Description
This vibrant broccoli zucchini skillet is a quick, healthy, and customizable dinner packed with fresh veggies, garlic, and herbs. Ready in just 20 minutes, it’s perfect for busy weeknights and can be adapted for any diet or occasion.
Ingredients
- 3 cups broccoli florets (about 10 oz), cut into bite-sized pieces
- 2 medium zucchini (about 10 oz), sliced into half-moons
- 2 tablespoons olive oil
- 3 garlic cloves, minced
- 1/2 medium red onion, thinly sliced
- 1 tablespoon lemon juice (from 1/2 lemon)
- 1/2 teaspoon salt, or to taste
- 1/4 teaspoon black pepper, or to taste
- 1 teaspoon dried Italian herbs (oregano, basil, or a mix)
- Optional: 1/4 cup grated parmesan cheese (for serving)
- Optional: Pinch crushed red pepper flakes
- Optional: 1 cup cherry tomatoes, halved
- Optional: Fresh basil or parsley, chopped (for garnish)
Instructions
- Rinse and pat dry the broccoli and zucchini. Cut broccoli into bite-sized florets and slice zucchini into half-moons about 1/4-inch thick. Thinly slice the red onion and mince the garlic.
- Heat a large skillet over medium-high heat. Add olive oil and let it shimmer.
- Add broccoli florets to the skillet and sprinkle with a pinch of salt. Cook, stirring occasionally, until edges start to brown and broccoli turns bright green, about 4-5 minutes.

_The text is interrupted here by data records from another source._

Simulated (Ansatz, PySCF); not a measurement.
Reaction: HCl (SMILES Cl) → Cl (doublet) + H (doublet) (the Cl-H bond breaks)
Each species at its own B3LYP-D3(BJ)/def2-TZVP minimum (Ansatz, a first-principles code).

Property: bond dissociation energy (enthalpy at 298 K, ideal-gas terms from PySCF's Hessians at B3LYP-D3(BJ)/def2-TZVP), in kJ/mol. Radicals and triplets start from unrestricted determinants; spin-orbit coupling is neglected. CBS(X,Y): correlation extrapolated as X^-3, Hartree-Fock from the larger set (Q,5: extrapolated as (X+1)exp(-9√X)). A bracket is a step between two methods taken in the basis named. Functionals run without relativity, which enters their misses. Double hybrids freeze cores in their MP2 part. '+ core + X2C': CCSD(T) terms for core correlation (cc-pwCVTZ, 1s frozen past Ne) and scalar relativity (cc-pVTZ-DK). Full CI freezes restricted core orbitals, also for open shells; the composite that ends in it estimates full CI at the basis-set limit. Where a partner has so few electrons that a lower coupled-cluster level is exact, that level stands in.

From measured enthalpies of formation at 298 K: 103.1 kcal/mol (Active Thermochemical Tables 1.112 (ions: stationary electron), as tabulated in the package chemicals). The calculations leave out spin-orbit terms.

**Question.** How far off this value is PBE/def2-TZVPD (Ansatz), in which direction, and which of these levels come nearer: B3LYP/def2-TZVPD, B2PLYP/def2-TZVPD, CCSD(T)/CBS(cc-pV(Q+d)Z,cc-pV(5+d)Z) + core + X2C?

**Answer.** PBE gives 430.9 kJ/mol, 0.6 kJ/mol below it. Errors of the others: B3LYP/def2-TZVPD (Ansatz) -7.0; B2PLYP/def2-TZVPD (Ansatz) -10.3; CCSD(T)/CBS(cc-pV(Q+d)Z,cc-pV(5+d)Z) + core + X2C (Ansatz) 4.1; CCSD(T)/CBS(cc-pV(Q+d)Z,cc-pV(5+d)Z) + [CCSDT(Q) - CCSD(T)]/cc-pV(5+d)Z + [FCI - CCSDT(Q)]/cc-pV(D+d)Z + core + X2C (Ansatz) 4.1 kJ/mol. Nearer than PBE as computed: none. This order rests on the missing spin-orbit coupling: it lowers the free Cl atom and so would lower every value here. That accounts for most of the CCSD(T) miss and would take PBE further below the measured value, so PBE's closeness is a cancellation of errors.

- Add zucchini slices and red onion. Stir well, then let sit for 1-2 minutes before stirring again. Cook until zucchini is just tender and onion is softening, about 3 minutes.
- Lower heat to medium. Push veggies to the edges and add minced garlic to the center. Stir for 30 seconds until fragrant. Sprinkle in Italian herbs and black pepper, then toss everything together.
- Squeeze lemon juice over the skillet and give a final toss. Taste and adjust salt or pepper as needed.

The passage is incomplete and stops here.